Varlena, LLC | PostgreSQL General Bits Newsletter

PostgreSQL Training,
Consulting & Support

By A. Elein Mustain

4-Aug-2003 Issue: 37

Archives |

General Tidbits |

Google General Bits |

Prev |

General Bits is a column loosely based on the PostgreSQL mailing list pgsql-general.
To find out more about the pgsql-general list and PostgreSQL, see www.PostgreSQL.org.

Bookmark Changes!
Check your bookmarked URLs	1-Aug-2003

The URLs for the individual issues of General Bits will be in flux as I do a little housecleaning. A bookmark to 32.html, for example, may no longer work. For consistent access to older issues, bookmark the Archive page listed below.

The following bookmarks will remain stable.

Current Issue: http://www.varlena.com/GeneralBits/
Archives: http://www.varlena.com/GeneralBits/archive.php
TidBits: http://www.varlena.com/GeneralBits/Tidbits/
Portuguese: http://www.varlena.com/GeneralBits/po.php

Editor: elein at varlena.com

Python Interface moved
[HACKERS] python interface 31-Jul-2003

The client side python interface for 7.4 has been removed from the regular CVS source tree. It can now be found at

http://www.pygresql.org

The interface for 7.3 and earlier remains in the ordinary distribution.

This change is somewhat out of the ordinary. In the past interfaces have moved to gborg.postgresql.org. On gborg the page for the PyGreSQL project the website link points to pygresql.org. It is unclear whether the CVS, bugs and features links will be maintained on gborg.

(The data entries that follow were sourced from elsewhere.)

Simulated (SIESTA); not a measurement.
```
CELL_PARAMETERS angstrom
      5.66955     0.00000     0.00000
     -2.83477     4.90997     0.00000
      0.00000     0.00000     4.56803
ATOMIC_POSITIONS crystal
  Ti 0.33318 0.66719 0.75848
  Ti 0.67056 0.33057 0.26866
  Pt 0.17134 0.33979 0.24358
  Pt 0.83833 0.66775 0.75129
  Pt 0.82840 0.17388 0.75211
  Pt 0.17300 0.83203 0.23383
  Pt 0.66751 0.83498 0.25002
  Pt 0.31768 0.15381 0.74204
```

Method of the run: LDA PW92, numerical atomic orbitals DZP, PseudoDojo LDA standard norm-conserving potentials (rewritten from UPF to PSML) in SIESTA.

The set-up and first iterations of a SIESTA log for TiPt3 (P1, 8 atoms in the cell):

Contributors: Bruce Momjian pgman at candle.pha.pa.us, Marc G. Fournier scrappy at hub.org, Tom Lane tgl at sss.pgh.pa.us, D'Arcy J.M. Cain darcy at PyGreSQL.org

Trigger to implement Exclusive OR
[SQL] unique value - trigger? 17-Jul-2003

Suppose we had a table representing processes tasks like this:

	=# \d procs
	                Table "procs"
	   Column   |         Type          | Modifiers
	 -----------+-----------------------+-----------
	  pid       | integer               | not null
	  task      | character varying(10) | not null
	  owner     | character varying(10) | not null
	  IsActive  | boolean               |

The tasks are executed in single-threaded mode, one after the other. No two processes can be active at the same moment. What is wanted is the exclusive OR behavior like a radio button set.

The problem is how to keep the table updated with one and only one record in the table with IsActive set as TRUE. When a process is made active active, any other active process must be set to inactive.

The implementation is a trigger that fires when a processes updated to active which updates the row that was previously set to active as inactive. Here is the function and trigger.

	CREATE TRIGGER proc_current AFTER UPDATE OR INSERT ON procs
	FOR EACH ROW EXECUTE PROCEDURE proc_current_trigger();


	CREATE FUNCTION proc_current_trigger() RETURNS TRIGGER AS '
	BEGIN
	  IF NEW.IsActive THEN
	    UPDATE procs SET IsActive = ''f''
	    WHERE pid != NEW.pid AND IsActive = ''t'';
	  END IF;
	  RETURN NEW;
	END' LANGUAGE 'plpgsql';

Both INSERT and UPDATE cases are being handled by the trigger to ensure that integrity remains. Because there is no DELETE trigger and no action when a process is set to inactive, it is possible to have no active processes.

The function checks to see if the new or updated row is set to active, and if so, unset all (should only be one!) other rows to inactive. The other is accomplished by excluding the new row by pid in the where clause.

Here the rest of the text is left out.